22

Let's say someone uses my intellectual property without my consent and uses it for commercial purposes. Can I wait until they've made many millions of dollars off of my work, so that I can sue and take a large portion of or all of that money? This takes place in the United States

0

1 Answer 1

27

Equitable remedies such as disgorgement (recovery of profits) are typically subject to equitable bars to recovery such as laches. Laches reflects the maxim that "equity aids the vigilant and not the idolent" (Snell's Equity, § 5). The doctrine of laches gives a court discretion to bar a claim when the plaintiff unreasonably delays bringing a claim.

It is certainly "legal" for a plaintiff to sit on a potential claim for any amount of time before actually filing suit, but I take it you are asking whether such behaviour would limit the amount recoverable by disgorgement of profits under the Copyright Act.

The Supreme Court answered this in Petrella v. Metro-Goldwyn-Mayer Inc., 572 U.S. 663 (2014).
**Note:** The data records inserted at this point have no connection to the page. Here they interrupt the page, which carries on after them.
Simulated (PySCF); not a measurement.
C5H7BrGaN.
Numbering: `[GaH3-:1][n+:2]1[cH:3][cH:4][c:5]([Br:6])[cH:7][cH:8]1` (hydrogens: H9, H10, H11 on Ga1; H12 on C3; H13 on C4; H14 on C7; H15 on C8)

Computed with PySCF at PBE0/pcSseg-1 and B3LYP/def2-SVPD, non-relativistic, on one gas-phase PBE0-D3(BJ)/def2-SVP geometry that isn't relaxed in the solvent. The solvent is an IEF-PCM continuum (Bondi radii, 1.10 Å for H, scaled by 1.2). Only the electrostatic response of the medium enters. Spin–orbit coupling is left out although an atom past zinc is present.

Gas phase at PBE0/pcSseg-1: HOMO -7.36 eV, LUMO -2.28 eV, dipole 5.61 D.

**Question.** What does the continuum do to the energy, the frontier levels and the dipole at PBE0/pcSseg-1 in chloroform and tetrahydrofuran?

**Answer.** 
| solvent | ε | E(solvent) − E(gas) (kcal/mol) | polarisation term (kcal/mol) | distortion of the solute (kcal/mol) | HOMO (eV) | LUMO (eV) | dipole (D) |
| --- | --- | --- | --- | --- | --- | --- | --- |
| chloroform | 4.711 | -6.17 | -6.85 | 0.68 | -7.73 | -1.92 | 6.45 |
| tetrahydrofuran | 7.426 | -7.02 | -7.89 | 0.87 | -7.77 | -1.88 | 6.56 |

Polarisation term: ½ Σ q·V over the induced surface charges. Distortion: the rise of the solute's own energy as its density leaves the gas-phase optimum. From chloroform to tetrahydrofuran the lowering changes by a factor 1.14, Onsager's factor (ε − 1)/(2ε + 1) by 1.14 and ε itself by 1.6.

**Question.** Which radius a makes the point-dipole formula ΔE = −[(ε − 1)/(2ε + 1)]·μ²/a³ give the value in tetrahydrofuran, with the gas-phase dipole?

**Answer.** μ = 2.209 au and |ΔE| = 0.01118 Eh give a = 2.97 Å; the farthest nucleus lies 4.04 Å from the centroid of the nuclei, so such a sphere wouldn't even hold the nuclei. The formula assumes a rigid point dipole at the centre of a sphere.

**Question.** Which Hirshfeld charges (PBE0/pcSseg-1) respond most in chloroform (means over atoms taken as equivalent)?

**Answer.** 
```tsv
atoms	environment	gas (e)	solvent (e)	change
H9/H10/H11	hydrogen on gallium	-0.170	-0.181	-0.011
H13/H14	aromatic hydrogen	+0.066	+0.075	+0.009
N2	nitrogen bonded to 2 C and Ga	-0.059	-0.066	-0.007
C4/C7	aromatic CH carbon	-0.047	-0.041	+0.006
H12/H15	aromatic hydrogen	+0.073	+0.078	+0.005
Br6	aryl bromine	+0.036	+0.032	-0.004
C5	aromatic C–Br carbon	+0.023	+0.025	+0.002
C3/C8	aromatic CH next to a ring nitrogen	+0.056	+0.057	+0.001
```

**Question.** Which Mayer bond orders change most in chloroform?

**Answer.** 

The Court said that given the statutory three-year limitations period in the Copyright Act, laches typically play no role. The concerns about delays normally handled by laches were considered by Congress and reflected in the three-year limitations period (p. 685):

That regime leaves "little place" for a doctrine that would further limit the timeliness of a copyright owner's suit.

However, in extraordinary circumstances, laches may still play a role. The Court gave two examples:

  • Chirco v. Crosswinds Communities, Inc., 474 F. 3d 227 (CA6 2007): defendants were alleged to be using architectural designs without permission, in violation of the plaintiffs' copyright; the plaintiffs were aware of the building projects but took "no steps to halt the housing development until more than 168 units were built"; the Court of Appeals found that the order sought by the plaintiffs that the houses be destroyed was barred by laches, even though the lawsuit was brought within the three-year limitation period.
  • New Era Publications Int'l v. Henry Holt & Co., 873 F. 2d 576, 584–585 (CA2 1989): plaintiffs were aware for two years of a book being published in violation of their copyright; the Court of Appeals held that laches barred the injunctive relief of destruction, but allowed a damages remedy.

The Court distinguished the remedy sought by Petrella from that sought in Chirco and New Era. In Chirco and New Era, the plaintiffs were seeking destruction of the works. The plaintiff Petrella was seeking only disgorgement.

The Court said (p. 687):

the circumstances here may or may not (we need not decide) warrant limiting relief at the remedial stage, but they are not sufficiently extraordinary to justify threshold dismissal.

Should Petrella ultimately prevail on the merits, the District Court, in determining the appropriate injunctive relief and assessing profits, may take account of her delay in commencing suit. In doing so, however, that court should closely examine MGM's alleged reliance on Petrella's delay. This examination should take account of MGM's early knowledge of Petrella's claims, the protection MGM might have achieved through pursuit of a declaratory judgment action, the extent to which MGM's investment was protected by the separate-accrual rule, the court's authority to order injunctive relief “on such terms as it may deem reasonable,” § 502(a), and any other considerations that would justify adjusting injunctive relief or profits.

That paragraph emphasizes that in equity, remedies and defences are discretionary and flexible.

My reading is that:

  1. it would have to be quite extraordinary for a disgorgement remedy under the Copyright Act to be completely barred due to laches; and
  2. if the court came to believe that the delay was intentional and with the purpose of trying to run up the disgorgement amount, it may exercise its discretion to reduce the amount that is recoverable.
2
  • 4
    The way I read Chirco (not a lawyer), it sounds like they could have gotten "monetary damages and injunctive relief" even though the judge "might well debate the wisdom of a three-year statute-of-limitations period that would permit the extensive construction that occurred in this case before the filing of a complaint". But since they didn't ask for money, but for the 168 units (of which 141 were already sold and 109 occupied) to be torn down the judge said that: "the relief sought will work an unjust hardship upon the defendants or upon innocent third parties", and told them to take a hike.
    – Frodyne
    Commented Jul 10, 2023 at 15:01
  • Comments have been moved to chat; please do not continue the discussion here. Before posting a comment below this one, please review the purposes of comments. Comments that do not request clarification or suggest improvements usually belong as an answer, on Law Meta, or in Law Chat. Comments continuing discussion may be removed.
    – feetwet
    Commented Jul 11, 2023 at 1:10

You must log in to answer this question.

Not the answer you're looking for? Browse other questions tagged .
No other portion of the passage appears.